A new research study explained how negative mass particles could be created.
According to science, all things in this world have mass. Thus, everything that exists is governed by Isaac Newton’s laws of motion. For instance, if you push a chair, it will move in the direction of where you pushed it. However, that is not the case with objects consisting negative mass particles as they tend to do the opposite.
For years, physicists have spent time and effort to find real-world examples of negative mass. But now, for the first time in the fields of quantum physics, a team of researchers from the University of Rochester not only found examples but actually succeeded in creating particles with negative mass.
In a study published in the journal Nature Physics, Nick Vamivakas, an associate professor of quantum optics and quantum physics at Rochester’s Institute of Optics, together with his colleagues explained in details how they created the particles in an atomically thin semiconductor.
“Here we study the interaction between out-of-equilibrium cavity photons and both neutral and negatively charged excitons, by embedding a single layer of the atomically thin semiconductor molybdenum diselenide in a monolithic optical cavity based on distributed Bragg reflectors,” the researchers wrote in their paper.
Negative Mass Particles
According to the researchers, their experiment is the first example of how particles exhibiting negative mass could be made. During the experiment, the team used a device consists of two mirrors that create optical microcavity. Apparently, this kind of structure can confine the light at different colors of the spectrum based on how the researchers spaced the mirrors.
The negative mass particles were then created when the photons on the laser and the excitons in the ultra-thin semiconductor made of molybdenum diselenide interacted with each other.
“The interactions lead to multiple cavity polariton resonances and anomalous band inversion for the lower, trion-derived, polariton branch—the central result of the present work,” the researchers explained.
“Our theoretical analysis reveals that many-body effects in an out-of-equilibrium setting result in an effective level attraction between the exciton-polariton and trion-polariton accounting for the experimentally observed inverted trion-polariton dispersion.”
According to ExtremeTech, an exciton is a bound quantum state of an electron, a so-called “electron hole” where an electron could exist in the semiconductor. Interaction with the electron in its quantum state eventually resulted in the creation of a new quasiparticle, dubbed as polariton, that has negative mass.

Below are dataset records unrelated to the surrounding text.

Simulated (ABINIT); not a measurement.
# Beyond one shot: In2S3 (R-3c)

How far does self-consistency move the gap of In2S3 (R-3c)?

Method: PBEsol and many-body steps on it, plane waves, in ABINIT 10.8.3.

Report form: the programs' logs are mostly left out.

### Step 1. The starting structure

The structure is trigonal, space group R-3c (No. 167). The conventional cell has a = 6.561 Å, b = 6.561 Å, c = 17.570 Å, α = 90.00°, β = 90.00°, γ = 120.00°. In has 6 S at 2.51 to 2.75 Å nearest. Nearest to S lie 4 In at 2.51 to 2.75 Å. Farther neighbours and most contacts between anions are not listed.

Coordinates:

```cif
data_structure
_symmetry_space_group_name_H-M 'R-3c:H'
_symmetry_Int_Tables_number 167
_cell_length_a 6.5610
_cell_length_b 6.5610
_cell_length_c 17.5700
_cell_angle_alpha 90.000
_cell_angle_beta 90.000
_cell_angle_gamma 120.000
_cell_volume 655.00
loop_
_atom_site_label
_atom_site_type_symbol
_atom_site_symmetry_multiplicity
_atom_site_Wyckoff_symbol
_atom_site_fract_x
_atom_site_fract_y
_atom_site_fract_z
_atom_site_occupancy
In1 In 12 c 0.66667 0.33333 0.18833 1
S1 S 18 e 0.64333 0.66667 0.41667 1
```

“By causing an exciton to give up some of its identity to a photon to create a polariton, we end up with an object that has a negative mass associated with it,” Vamivakas said. “That’s kind of a mind-bending thing to think about, because if you try to push or pull it, it will go in the opposite direction from what your intuition would tell you.”
While the researchers were able to verify the existence of the negative mass qualities during the experiment, they admit that they are still far from harnessing its power or creating something out of it. According to Vamivakas, he and his team will continue to explore the potentials of their device to produce laser substrates and learn the physical implications of creating the negative mass particles using the said device.
“We’re dreaming up ways to apply pushes and pulls—maybe by applying an electrical field across the device—and then studying how these polaritons move around in the device under application of external force.”